Learn to love Alaska
Bingo. Comparing the breakage rate for tablets that have been handed out to middle schoolers to that for tablets which have been bought by (and presumably used mostly by) adults is meaningless.
That said, if the contract stipulated that they were supposed to have Gorilla Glass screens and they didn't come so equipped, then that's fraud. If fraud is proven, then hopefully this results in some hefty financial penalties and/or jail time for those responsible.
You get what you pay for.
Buy some shitty cheap OEM android tablet where 1 in 10 breaks in the hands of children, you got what you paid for.
The only joke about this is it costs a minimum $600 because of a subscription based pricing structure. So $50 spent on the actual tablet hardware and $550 spent on bullshit.
Not saying that iPad's are the solution, but you think a company set up to provide devices for the K - 12 age group might have invested a little more heavily in industrial design considering that children are not going to respect a device, especially if its handed to them for free.
I haven't thought of anything clever to put here, but then again most of you haven't either.
Exactly where in my post did I claim it made teaching or learning any better or worse? I didn't. I don't know yet if the students will come out stupid or smart as a result of having iPads. All I know is that I taught them with a textbook last term, and I'm teaching them with an iPad this term, despite the claims that such a feat is impossible.
I didn't say iPads won't get broken, dropped, smashed, go for a swim, get run over, or get placed in the same backpack as a shotput (yes, that's happened to a student's cell phone.) And I didn't say they were cheaper or more expensive.

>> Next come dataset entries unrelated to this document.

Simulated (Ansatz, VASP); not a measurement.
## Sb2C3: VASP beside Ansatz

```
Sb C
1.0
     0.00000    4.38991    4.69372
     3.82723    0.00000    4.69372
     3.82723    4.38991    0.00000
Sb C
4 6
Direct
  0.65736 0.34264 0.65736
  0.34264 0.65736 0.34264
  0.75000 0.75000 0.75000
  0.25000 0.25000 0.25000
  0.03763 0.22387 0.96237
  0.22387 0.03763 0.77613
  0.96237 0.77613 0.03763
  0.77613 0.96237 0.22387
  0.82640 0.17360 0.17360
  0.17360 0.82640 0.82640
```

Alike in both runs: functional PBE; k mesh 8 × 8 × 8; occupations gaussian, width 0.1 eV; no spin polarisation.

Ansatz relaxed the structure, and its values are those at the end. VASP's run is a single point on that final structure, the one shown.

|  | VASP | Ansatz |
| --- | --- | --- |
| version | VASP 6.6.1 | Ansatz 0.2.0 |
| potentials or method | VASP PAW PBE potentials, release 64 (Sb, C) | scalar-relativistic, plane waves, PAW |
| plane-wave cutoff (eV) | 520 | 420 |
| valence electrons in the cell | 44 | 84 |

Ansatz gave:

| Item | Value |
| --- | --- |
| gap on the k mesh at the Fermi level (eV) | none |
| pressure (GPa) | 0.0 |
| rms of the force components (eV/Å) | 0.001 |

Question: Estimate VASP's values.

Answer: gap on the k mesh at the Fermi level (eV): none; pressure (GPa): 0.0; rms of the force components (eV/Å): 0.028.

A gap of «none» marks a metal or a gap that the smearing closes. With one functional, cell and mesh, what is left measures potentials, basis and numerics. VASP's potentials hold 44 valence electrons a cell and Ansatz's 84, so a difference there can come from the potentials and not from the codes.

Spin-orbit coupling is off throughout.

I have already seen two wrapped in self-funded Otter Boxes and Life-something-cases, because the student knew they were at risk of breaking them. And I do know the price of e-textbooks is considerably cheaper than the price of dead-tree textbooks, and I believe that if half the students can manage to avoid breaking their Precious over the life of about six classes, the savings over paper books will place them at the breakeven point. Every e-textbook used after that will save money, even if the tablet has to be replaced again.
Textbooks are psychotically expensive. That's the primary reason the schools are turning to tablets.